I suspected that Mr A Dinou would soon be gracing the letters page of the Sunday Mail (March 16th) following your front page article about Archbishop Chrysostomos and his remarks on the gay community as seen in the eyes of the church and “The perverse school of social deviance” as Dinou states in his usual unequivocal tone.
“Christians are now refused their legal right to even teach their children that homosexuality is anathema,” he spouts. Most people, in what we would call the civilised world, have moved on and it is easy to shrug off A Dinou’s comments as the same old ramblings of someone in their dotage.
However, when this and other of his homophobic comments and opinions that have appeared on your letters page are taken seriously by anyone with any power or influence, whether it be a group of ignorant thugs, a political party or religious fundamentalists, real harm is the result. From vicious beatings, murder and gang rapes in some countries, imprisonment in others like Saudi Arabia and Russia and the death penalty in some African countries.
Is this the future he wants to see for Cyprus to ease “The erosion of our moral standards”? Can he not see that a Church that espouses the views that he holds is a cruel and heartless Church.
Even The Pope has said of Gay people “Who am I to judge?”

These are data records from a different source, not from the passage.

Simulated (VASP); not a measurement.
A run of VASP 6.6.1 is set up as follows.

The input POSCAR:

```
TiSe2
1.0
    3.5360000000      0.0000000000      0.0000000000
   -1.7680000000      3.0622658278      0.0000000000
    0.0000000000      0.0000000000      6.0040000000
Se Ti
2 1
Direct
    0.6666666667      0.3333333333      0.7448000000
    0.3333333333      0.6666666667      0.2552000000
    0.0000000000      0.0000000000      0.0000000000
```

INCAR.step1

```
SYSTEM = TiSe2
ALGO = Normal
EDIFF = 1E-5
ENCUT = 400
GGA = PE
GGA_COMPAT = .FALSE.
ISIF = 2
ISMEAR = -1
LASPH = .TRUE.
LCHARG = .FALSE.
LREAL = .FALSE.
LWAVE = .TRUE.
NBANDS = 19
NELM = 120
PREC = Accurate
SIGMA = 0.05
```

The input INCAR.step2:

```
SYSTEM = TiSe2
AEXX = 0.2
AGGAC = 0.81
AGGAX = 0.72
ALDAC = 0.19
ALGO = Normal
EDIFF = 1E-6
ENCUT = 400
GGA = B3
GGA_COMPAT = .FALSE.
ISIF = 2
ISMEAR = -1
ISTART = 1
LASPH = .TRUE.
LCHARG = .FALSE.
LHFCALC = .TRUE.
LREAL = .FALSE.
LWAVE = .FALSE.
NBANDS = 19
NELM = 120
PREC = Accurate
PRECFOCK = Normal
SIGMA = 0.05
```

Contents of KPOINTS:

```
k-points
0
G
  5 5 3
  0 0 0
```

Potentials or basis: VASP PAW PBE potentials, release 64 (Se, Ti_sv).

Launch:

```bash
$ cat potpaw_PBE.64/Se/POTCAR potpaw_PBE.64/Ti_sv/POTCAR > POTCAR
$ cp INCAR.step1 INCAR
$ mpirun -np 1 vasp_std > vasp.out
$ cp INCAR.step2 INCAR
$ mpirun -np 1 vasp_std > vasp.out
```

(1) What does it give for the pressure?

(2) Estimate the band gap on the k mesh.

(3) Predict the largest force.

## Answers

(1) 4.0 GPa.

I’m sure Mr Dinou can dig up a couple of lines from the Old Testament, condemning gays but he will also be fully aware that The Bible also states that gathering firewood on a Sunday, eating shellfish and wearing clothes of more than one fibre are all punishable by stoning to death, however I don’t remember any letters by him speaking on the evils of the prawn sandwich or the cotton polyester shirt.
What is it about the religious that they have this creepy obsession with what happens in the bedroom between consenting adults?
I know a Christian couple (a man and a woman) whose son, in his twenties, is gay.
He was not turned gay as A Dinou has suggested can happen in previous letters, he was just born as he is and is very much loved by his parents. I am interested to know how Mr Dinou would react should he find himself in the same position. Somehow I doubt that he would be thinking “Now what would Jesus do?”
Why is it that those like A Dinou find harm when there is none and loathing where there is only love?